Posted on November 2, 2025 by News Desk

By Joseph Marshall

Last week in Montreal, hundreds of black-coated men stood outside the Israeli Consulate. Their signs were simple: “Torah first, draft last.” “We will not be soldiers.” The air was tense but calm, a mix of prayer and protest. The demonstration came in response to Israel’s decision to end decades of exemptions for Haredi men from military service. For the religious community, it was a call to defend their way of life. For others, it was a sign that Israel’s long argument over equality in service had finally reached its boiling point.

The story began in 1948, when Israel was barely a few months old and surrounded by enemies. Every man and woman was expected to serve. David Ben Gurion, Israel’s first prime minister and defense minister, faced a difficult choice. The Holocaust had destroyed the great yeshivas of Europe. The few scholars who remained in the Land of Israel were viewed as the last bearers of a fragile tradition. Leaders of Agudat Yisrael asked Ben Gurion to spare a few hundred young men so that Torah study could continue.

Ben Gurion agreed. He exempted about 400 students, calling it a temporary measure for those who studied full time. In a 1951 letter to IDF Chief of Staff Yigael Yadin, he invoked Section 12 of the Defense Service Law, which allowed exemptions at the defense minister’s discretion. The arrangement was clear and limited. Those who studied full time could defer service, but only while they were actually learning. It was not meant to grow or last forever.

What began as a narrow exception soon became routine. The number of students grew, the population of the Haredi community expanded, and so did political influence. Religious parties like Agudat Yisrael and later Shas became key partners in coalition governments, using their leverage to preserve and expand the exemption. The arrangement gained a name: “Torato Umanuto,” meaning “his Torah is his profession.”

By the 1990s, resentment was widespread. Secular Israelis saw their children sent to the army year after year while entire Haredi neighborhoods remained exempt. In 1998 the Supreme Court ruled that the defense minister’s discretion could no longer justify so many exemptions and demanded a proper law. The Tal Committee was formed, chaired by Justice Zvi Tal. It proposed that students defer service until age 22, then choose between military service, civilian service, or continued study. In 2002 the Knesset passed the Tal Law to formalize the arrangement.

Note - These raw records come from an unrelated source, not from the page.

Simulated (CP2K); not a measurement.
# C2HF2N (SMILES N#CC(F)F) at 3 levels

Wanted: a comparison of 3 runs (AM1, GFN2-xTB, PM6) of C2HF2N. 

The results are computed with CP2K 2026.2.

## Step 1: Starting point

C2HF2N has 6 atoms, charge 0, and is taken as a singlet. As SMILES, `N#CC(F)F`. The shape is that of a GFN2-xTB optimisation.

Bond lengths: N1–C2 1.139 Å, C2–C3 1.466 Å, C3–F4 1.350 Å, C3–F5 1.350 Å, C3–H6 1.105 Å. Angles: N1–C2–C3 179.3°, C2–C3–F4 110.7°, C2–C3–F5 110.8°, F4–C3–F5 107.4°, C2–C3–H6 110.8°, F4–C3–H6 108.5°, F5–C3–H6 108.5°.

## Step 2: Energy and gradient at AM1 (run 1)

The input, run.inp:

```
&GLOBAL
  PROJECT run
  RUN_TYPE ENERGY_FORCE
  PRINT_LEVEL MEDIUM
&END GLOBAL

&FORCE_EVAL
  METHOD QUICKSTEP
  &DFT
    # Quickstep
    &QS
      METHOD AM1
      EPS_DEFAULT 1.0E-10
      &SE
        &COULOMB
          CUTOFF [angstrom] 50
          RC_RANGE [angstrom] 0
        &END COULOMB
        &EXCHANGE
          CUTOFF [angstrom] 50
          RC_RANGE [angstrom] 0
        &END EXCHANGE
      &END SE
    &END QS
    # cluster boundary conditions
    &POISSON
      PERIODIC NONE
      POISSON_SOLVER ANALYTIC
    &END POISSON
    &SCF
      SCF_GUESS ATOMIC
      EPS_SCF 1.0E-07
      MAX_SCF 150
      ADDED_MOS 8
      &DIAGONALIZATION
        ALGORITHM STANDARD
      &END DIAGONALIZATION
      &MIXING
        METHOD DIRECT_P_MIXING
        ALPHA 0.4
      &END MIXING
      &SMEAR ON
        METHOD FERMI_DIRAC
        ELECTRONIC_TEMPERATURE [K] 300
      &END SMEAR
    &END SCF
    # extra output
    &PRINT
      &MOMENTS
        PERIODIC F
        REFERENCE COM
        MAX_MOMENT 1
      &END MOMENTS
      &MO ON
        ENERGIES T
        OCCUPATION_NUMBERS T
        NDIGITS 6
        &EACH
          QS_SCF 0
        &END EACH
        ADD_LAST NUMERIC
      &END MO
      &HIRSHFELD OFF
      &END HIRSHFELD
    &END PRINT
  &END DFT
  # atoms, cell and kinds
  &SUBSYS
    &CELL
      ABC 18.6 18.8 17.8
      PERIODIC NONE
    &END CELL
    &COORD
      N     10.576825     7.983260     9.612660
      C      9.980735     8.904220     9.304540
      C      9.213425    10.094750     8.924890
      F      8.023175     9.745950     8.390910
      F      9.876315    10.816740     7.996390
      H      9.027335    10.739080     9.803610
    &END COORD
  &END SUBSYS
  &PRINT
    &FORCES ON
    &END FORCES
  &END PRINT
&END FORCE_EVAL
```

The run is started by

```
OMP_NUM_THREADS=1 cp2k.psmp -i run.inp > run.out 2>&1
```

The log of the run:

The law did little. Few Haredi men enlisted. Critics said it deepened inequality instead of fixing it. In 2012 the Supreme Court struck it down, leaving the government scrambling again. Each attempt to create a new system failed under political pressure. The country grew more divided between those who saw the arrangement as unjust and those who saw it as sacred.

In June 2024 the Supreme Court ruled that without a valid law there could be no exemption. It ordered the government to start drafting yeshiva students and to cut funding to any institution that refused to cooperate. Within weeks, the army began sending draft notices. For the first time in generations, many religious young men faced the prospect of service.

To the Haredi community, the ruling was a blow to their identity. They believe Torah study protects the Jewish people just as soldiers protect the borders. They fear conscription will erode their faith and isolate their institutions. To secular Israelis, it was a long-awaited correction. A country at war, they argue, cannot afford separate rules for separate citizens.

The political fallout was swift. Prime Minister Benjamin Netanyahu’s coalition, reliant on Haredi parties, began to shake. Street protests erupted across Israel, some in support of the ruling, others against it. The debate became less about law and more about what kind of country Israel wants to be.

More than seventy years after Ben Gurion exempted 400 scholars to preserve Jewish learning, that small decision still shapes the nation. What began as an act of compassion turned into a defining test of fairness, faith, and national identity. And as the protests in Montreal showed, the argument is no longer confined to Israel. It belongs to every Jewish community wrestling with the same question: how to balance devotion to Torah with duty to the state.